Incongruities In High Quality | ETF Trends

By Scott Opsal, Director of Equities, The Leuthold Group

Quality is one of the most popular and successful of the equity market’s quant factors. It is intuitively appealing and serves as a useful defensive strategy in falling markets. Low Volatility and Dividend Growth are also defensive factors, while Momentum and High Beta are viewed as aggressive or bullish factors. These offsetting behaviors would seem to make for excellent diversification opportunities in equity portfolios, and for the most part, that is true.

However, we note that Quality failed to display its defensive personality in the fourth quarter selloff, throwing a wrench into the workings of portfolio diversification and downside protection.

Recent Returns

As a traditionally defensive attribute, we would expect Quality to underperform in strong up markets. That proved true in the bull market’s spectacular run from 2/11/16 through 1/26/18, when the S&P 500 gained a total return of 63.5%.

Chart 1 illustrates that High Quality (measured by the S&P 500 Quality Index) lagged the parent S&P 500 index by nearly 10% during the peaking process. We wondered whether this shortfall was due to the Tech sector’s dominance during that period, so we also assessed the Sector Neutral Quality Index produced by MSCI. This measure lagged the parent MSCI USA Index by 7%, suggesting that Quality itself, rather than sector weightings, accounted for the bull market deficit.

Chart 1

Chart One Quality Spreads

While the blow-off phase of the bull run found Quality’s performance lagging, as expected, we were drawn to its lack of protection in the final quarter of 2018. Looking for Quality to buffer losses in the bearish decline, we instead observed that Quality lagged the core indexes on the way down as well. Chart 2 demonstrates that both Quality measures failed to beat their parent indexes as the S&P 500 dropped 14% from the September 20th high through year end. Even measured at the December 24th low, when the S&P 500 was down 19.4% from its September peak, Quality’s excess return was a no-show.

Chart 2

Chart two quality spreads

Table 1 reveals that the most popular Quality-focused ETFs also fared worse than the S&P 500 during the fourth quarter.

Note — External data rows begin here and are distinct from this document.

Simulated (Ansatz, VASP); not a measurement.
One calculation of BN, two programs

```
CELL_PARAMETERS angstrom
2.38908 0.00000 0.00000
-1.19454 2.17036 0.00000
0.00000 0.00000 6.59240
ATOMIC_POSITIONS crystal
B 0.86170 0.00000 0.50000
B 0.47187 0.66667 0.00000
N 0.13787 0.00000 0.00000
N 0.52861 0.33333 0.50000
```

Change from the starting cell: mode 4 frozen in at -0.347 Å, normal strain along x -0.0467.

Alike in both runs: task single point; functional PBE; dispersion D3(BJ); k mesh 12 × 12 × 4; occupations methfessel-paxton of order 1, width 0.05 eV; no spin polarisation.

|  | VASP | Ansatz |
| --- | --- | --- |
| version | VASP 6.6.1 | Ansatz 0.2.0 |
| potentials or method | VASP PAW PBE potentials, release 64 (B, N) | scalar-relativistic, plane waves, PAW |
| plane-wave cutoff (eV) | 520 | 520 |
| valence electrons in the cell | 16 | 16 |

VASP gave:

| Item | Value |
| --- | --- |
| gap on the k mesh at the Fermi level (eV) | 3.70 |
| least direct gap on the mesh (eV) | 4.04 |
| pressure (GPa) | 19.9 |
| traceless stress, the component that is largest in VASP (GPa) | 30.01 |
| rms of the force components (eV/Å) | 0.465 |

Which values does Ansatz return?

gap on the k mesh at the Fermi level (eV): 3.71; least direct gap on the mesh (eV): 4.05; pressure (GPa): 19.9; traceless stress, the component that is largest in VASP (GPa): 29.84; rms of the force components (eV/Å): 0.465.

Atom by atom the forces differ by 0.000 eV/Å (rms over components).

Table 1: Quality ETF Performance in 4Q 2018

What might account for this incongruent behavior, given the clear differences in market psychology and style performance during these two periods? Our research focused on several topics for further investigation.

Is Quality Really Defensive?

We took a deeper look at several smart beta factors to confirm that they deserve their defensive reputations. This analysis considers monthly returns over the past 20 years by bucketing returns into up or down months as measured by the S&P 500. Our defensive hypothesis predicts that Quality, Low Volatility, and Dividend Growth (represented by the S&P 500 Dividend Aristocrats) would perform slightly worse in up markets but make up for that by protecting in down markets. Table 2 presents the “hit rates” for each factor, illustrating how often they outperform or underperform the S&P 500, depending on the market’s overall direction.

Table 2

Factor Outperformance

This analysis shows that defensive factors do underperform in up months but outperform in a large percentage of down months. Interestingly, Quality is the least extreme of the defensive factors, outperforming in more than 47% of up months and protecting in 76% of down months, compared to more than 80% protection from Volatility factors.

Table 3 displays factor defensiveness using capture rates, a calculation widely used by mutual fund analysts. Capture rate measures the percentage participation of an investment in up and down periods. When selecting defensive factors, the most important statistic is having a participation rate in down markets that is well below 100%. A lower downside-capture percentage means the asset generally falls less than the market, and we see that each of our defensive candidates passes this test. Quality participates the most in positive months and falls 76% as fast as the market in down months. Volatility and Dividend factors appear to provide more resilience in down markets but offer less upside capture in rising markets, giving the investor a range of choices in setting their risk/return tradeoffs.

Table 3

Table 3 Average Return

Diversification And Correlations

Not only did Quality fail to provide downside protection in the fourth quarter of 2018, the diversification effect of mixing factors together also failed to materialize. Chart 3 shows the 21-day rolling correlations between factors during 2018, depicting a complete change in behavior as the market topped out in late September. During the turbulence in February, correlations tightened into the mid-90% range for all factors. The summer’s grind higher saw Quality stick tight to the broad market while Low Volatility and Dividend Growth broke off as the Social/Mobile/Cloud phenomenon reached its peak. As the market topped on September 20th and began a rapid decline into year end, correlations jumped quickly, with Low Volatility remaining the best diversifier.